In other news, support for the #CALL, #REFS, #EREFS, #PUSHS, #POKES and #POPS macros in ASM mode has been added, which means that skool2asm.py won’t choke on skool files that contain them. So now the only skool macros not supported in ASM mode are the image-creating ones: #FONT, #SCR, #UDG and #UDGARRAY. Which, I hope you will agree, makes sense: it’s hard to insert an image in a plain text ASM file.

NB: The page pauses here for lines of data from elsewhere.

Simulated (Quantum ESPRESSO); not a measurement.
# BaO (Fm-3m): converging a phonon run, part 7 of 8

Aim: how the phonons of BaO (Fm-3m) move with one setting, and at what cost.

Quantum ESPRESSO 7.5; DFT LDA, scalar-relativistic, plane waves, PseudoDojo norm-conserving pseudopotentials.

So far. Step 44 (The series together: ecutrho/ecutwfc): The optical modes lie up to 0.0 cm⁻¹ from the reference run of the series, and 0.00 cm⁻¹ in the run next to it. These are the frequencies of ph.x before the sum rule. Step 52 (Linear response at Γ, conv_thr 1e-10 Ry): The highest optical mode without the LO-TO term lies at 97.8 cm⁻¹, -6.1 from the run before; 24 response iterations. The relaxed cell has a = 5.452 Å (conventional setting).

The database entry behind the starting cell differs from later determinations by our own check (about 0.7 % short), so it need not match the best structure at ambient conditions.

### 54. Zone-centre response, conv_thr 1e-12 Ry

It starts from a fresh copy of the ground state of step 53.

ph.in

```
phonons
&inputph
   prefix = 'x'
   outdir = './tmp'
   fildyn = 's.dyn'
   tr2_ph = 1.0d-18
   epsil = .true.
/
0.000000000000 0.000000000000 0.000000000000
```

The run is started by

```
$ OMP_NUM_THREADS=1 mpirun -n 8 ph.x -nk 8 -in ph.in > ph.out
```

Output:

And finally, if you’ve ever considered using SkoolKit to create a Spectrum game disassembly but were put off by the sickly pastel colours in the default CSS file, then be put off no longer. SkoolKit 3.1 includes a dark theme CSS file: skoolkit-dark.css. Quite literally, it is the exact inverse of the traditional skoolkit.css. To try it out with the Manic Miner disassembly (for example), just add the following section to examples/manic_miner.ref (included with SkoolKit):

[Paths]
StyleSheet=skoolkit-dark.css

or leave the ref file as it is and use the handy new ‘-c’ option of skool2html.py when building the disassembly:

skool2html.py -c Paths/StyleSheet=skoolkit-dark.css examples/manic_miner.ref

Either way, you can now revel in the darkness.